Letter from Espargal: 4 of 2012

It’s Friday night. (That’s as far as it got - brain clog, all slog, no blog.)

Now it’s Sunday. The question is what to say about walks, work, weather and widows that hasn’t been said umpteen times before. Shakespeare, Dickens, Austen et al would surely have thought of something although no doubt they had their off days as well.

The week, like so many other weeks, has been gobbled up by a thousand lilliputian pursuits. While most of them have been useful pursuits, they amount to very little, certainly very little that’s reportable. Is it my lot, I sometimes wonder, to pursue mini-goals for the rest of my life or is there something that I still want to achieve apart, that is, from winning the Euromillions jackpot.

I guess it’s the kind of rhetorical question we face as we come to terms with looming septuagenarianism, when the probability of heroically rescuing grateful damsels grows remote and our best hope is to assist old ladies across the road.

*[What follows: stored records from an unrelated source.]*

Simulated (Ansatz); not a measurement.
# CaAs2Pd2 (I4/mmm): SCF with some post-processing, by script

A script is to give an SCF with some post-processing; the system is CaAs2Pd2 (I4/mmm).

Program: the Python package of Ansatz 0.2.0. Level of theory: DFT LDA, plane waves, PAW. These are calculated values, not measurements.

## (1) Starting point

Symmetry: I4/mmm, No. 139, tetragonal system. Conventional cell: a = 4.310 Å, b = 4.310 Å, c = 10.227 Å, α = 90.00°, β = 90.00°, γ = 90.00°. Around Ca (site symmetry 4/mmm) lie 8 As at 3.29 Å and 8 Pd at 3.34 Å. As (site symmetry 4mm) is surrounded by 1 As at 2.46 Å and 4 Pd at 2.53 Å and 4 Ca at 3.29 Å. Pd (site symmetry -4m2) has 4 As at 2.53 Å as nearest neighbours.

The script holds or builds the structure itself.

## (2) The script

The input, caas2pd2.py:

I may bounce these reflections off our group of emailing ex-monks, Australians and South Africans who trained together in a novitiate west of Sydney in the sixties before falling by the wayside – or, at least, tumbling out of the monastery. Our group has recently expanded to take in a Communist parliamentary candidate in Sydney and an atheist research scientist in Queensland. We are nothing if not a heterogeneous collection of ex-monks.

On Thursday night I dreamed that I was introducing Hitler to a conference that he was about to address. As he entered the hall, I put out my hand to shake his but he gave it a dismissive half clasp before setting about his discourse. In my dream it was clear to me that Hitler did not regard me highly. I can only think that my brain was trying – unsuccessfully – to digest the BBC’s excellent series on Putin’s rise to power, the second part of which I’d watched a few hours before.

Then on Saturday night, after attending a lovely if poorly-attended concert of English music given by the Orchestra of the Algarve, I dreamed that someone gave me a cello as a gift, greatly to my surprise. At least he said it was a cello but it was huge, more like a double-base, and it instantly fell into a pool of water. I give up.

Jonesy has been taking lots more pictures. Please admire them if you’ve got this far and are going any further.

Some time ago I installed a new hit-counter on my blog, the one you can see at the top of the page. It is provided free by an outfit called StatCounter and is far the best that I have come across. There is also the professional version for those who are seriously interested in knowing who is accessing their websites.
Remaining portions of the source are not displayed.